This volume would be a valuable resource for several audiences. Especially
combined with its sister volumes, it would be particularly useful as a reference
for both emerging and established semanticists, as it covers many essential
topics all in one place, and incorporates various theoretical orientations,
frameworks, etc. The authors assume that their readers have some knowledge of
linguistics and meaning, but each chapter stands on its own in terms of
providing the necessary background and details of the topic and theoretical
approach. The volume as a whole has great breadth of coverage, but individual
chapters also display significant depth and insight into their focused topics.
Because of this, the volume would be excellent for a researcher to have on hand
for those times when she is beginning a new direction of research and is in
search of more literature on the topic, or needs to review a topic, framework,
or theory she does not usually investigate. The volume would also be valuable
for instructors of semantics-related material, either within linguistics or in a
related field such as philosophy or cognitive science.
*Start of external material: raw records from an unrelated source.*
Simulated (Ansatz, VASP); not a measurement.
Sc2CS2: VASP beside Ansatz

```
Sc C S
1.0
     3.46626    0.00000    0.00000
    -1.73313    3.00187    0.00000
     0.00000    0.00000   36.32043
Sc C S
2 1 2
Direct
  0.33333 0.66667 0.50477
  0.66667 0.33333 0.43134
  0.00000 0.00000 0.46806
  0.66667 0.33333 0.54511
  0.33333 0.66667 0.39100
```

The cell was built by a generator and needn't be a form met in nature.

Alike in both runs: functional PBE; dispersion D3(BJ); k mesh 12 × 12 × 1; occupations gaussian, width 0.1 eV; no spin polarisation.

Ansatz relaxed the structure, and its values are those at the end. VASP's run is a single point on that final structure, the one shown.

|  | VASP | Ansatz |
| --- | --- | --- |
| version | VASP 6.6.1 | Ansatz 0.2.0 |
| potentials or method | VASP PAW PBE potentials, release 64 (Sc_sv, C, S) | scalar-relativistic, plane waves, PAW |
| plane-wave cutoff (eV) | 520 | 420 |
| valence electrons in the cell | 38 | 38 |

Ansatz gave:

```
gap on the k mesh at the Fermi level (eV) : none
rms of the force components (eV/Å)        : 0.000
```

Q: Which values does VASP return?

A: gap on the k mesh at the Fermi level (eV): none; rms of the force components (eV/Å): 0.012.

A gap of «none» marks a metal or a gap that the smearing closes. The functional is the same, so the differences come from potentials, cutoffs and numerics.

The volume is intuitively and helpfully organized. Each chapter begins with a
list of contents and an abstract. Chapters are divided into sections depending
on subject matter, and most are clearly and helpfully organized. Many chapters
also reference other works in the same volume or one of the other two volumes.
The volume as a whole is fairly coherent. Chapters vary as to whether they have
a concluding section, but this is generally not an issue since each chapter
begins with an abstract. The references sections at the end of each chapter are
well populated and useful. The volume's extensive coverage is a positive trait,
but the lack of an index makes it less useful for individuals pursuing a
particular phenomenon or subtopic. This does not detract greatly from the
usefulness of the volume, however.

The breadth of content is impressive. A number of major frameworks and theories
are represented, and many others are well-referenced. The inclusion of
foundational and historical chapters is appreciated, as this information is
often not readily available in concise form. It is also useful to have summaries
of major theories in lexical, formal generative, cognitively-oriented, and
discourse-oriented semantics brought together in one place; many chapters
mention related work in pragmatics. Several chapters helpfully raise questions
for further research or point out areas that still need to be addressed. Several
bits of content are repeated across chapters, and numerous classic examples are
seen multiple times. This is perhaps more or less positive depending on how the
volume is used. For example, if one is reading it all together, having the same
basic information about Frege and Montague in multiple places is not necessarily
helpful. However, if a single chapter is referenced, it is good to have this
information wherever it is necessary. Likewise, the classic examples of the
morning star and the evening star, or the ''ham sandwich'' at the restaurant, are
good to repeat if the reader will only be looking at one or two chapters that
use the examples; however, it might be useful to include a bit more innovation
in the examples (perhaps the new examples could be included after reference to
the classics).

One already useful area, the section on methods, might be expanded upon by the
time of the next edition. As more semantic research is done in field and
experimental situations, there will be even more to say about these topics.
Another place for expansion would be the amount of cross-linguistic data, as
this is often a good starting point for expansion of research.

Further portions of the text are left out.